(Click here to see the image
without text.)
The Lunar Appenines (or Montes Apenninus in Latin) stretch for roughly
225 kilometers across the Lunar surface. One of its peaks, Mt. Hadley (where
the Apollo 15 astronauts landed) climbs 14000 feet into the sky. The Apennines
are bordered on one side by the smooth Mare Imbrium, an ancient, solidified
volcanic plain 1300 miles in diameter. (Only part of it is visible here.)
It formed when a huge asteroid impact some 4 billion years ago carved out
a huge crater. The heat and shock created by the impact caused lava flows,
which filled the crater and left the mountains around the rim. The craters
Eratosthenes and Timocharis are 58 and 34 kilometers in diameter, respectively.

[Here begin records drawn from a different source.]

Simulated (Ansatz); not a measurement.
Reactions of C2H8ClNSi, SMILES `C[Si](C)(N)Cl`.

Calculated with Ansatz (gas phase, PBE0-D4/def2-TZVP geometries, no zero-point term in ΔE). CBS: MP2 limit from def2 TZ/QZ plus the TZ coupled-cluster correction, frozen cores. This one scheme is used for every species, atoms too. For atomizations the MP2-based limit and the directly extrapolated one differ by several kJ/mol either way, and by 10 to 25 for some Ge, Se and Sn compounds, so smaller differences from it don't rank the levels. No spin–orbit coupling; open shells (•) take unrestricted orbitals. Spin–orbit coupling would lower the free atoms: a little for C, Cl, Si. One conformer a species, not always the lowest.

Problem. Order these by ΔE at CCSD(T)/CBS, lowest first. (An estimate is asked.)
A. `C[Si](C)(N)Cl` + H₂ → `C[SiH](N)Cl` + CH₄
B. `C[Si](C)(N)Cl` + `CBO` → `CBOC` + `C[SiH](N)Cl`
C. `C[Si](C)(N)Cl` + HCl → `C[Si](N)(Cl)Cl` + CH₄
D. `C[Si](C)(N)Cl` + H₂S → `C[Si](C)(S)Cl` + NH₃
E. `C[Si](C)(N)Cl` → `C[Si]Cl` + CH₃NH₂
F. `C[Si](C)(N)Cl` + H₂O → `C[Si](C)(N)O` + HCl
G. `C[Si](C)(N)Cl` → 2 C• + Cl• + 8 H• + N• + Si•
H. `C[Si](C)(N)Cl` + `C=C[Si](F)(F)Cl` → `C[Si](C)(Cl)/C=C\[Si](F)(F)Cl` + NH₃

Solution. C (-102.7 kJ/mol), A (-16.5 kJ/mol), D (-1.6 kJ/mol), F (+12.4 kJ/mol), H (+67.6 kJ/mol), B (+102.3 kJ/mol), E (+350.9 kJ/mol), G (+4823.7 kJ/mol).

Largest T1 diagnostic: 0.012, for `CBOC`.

Both of these impacts were made after the lava cooled. The small mountain-like
feature inside the Eratosthenes crater (called the central peak) was caused
by the shock of the impact. Archimedes (83 km), Autolycus (40 km), and
Aristillus (55 km), were formed before the lava flow stopped altogether. You
can see that only the rim of Archimedes is visible; the floor of the crater
was filled by lava. The Z symbol between Archimedes and Autolycus
is where Lunik 2, the first umanned spacecraft to reach the moon
(and sent by the Russians), touched down on 9/12/59.